Although a 50% tax on income above $23,000/year sounds scary, it’s not so bad for the middle class as it seems. The median household will pay a 25% income tax, while under the current system, federal income tax starts at 10%, FICA is 14.2% of what it costs the employer to employ a person, and state income tax typically starts around 1% and rises rapidly. A head of household making $46,000/year pays 14.9% of his gross income in taxes, or 13.8% of the cost to his employer. To take one state, in Wisconsin he’ll also pay 6.1% of gross income, or 5.6% of the cost to the employer. So in fact, his income taxes will be cut to 25% from 33.6%.
Obviously, this system becomes more and more of a tax increase as income goes up. Marginal tax in Virginia for a couple filing jointly with each person making $25,000 is 13.9% federal, 14.2% FICA, and 5.3% state, or 33.4% (the couple’s total liability under my system will be 27%, down from 31.6% right now). But even at $92,000, it’s 37.5% in my system compared with 35.6% in the current one.

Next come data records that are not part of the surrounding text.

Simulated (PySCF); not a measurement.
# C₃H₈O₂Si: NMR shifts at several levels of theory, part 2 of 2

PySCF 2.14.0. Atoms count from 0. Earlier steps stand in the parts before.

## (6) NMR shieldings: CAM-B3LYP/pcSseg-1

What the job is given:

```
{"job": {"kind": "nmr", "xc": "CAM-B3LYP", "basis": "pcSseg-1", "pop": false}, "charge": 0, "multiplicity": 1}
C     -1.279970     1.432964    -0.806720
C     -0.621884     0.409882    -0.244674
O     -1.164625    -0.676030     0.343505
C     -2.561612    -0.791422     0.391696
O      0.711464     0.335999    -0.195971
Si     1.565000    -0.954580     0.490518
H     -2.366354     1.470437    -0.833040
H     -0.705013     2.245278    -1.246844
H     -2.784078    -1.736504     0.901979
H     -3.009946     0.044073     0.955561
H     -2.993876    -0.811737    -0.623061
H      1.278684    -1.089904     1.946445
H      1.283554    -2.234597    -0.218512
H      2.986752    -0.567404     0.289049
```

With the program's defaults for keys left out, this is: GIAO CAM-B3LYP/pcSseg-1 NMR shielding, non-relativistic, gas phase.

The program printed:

If raising taxes on households making above $85,000-90,000 is too onerous, there’s a way out. Note that the assumption about corporate/dividend and capital gains taxes is that individual income is taxes at 60% in the highest bracket. The top quintile’s average income is just short of $150,000/year, so hiking its tax burden by 10% nets the government $6,000 per top quintile household, or $1,200 per household, or 2% of all taxes.
2% seems low, but it allows any of a) getting rid of the debt faster, b) spending more on social security, c) having a few deductions, or d) reducing every taxpaying household’s tax burden by $1,600, or equivalently raising the income tax threshold to $26,250. The tax hike at the top makes the break-even point the same as in a pure 0/50% system, but it cuts the taxes of people in the middle three quintiles more.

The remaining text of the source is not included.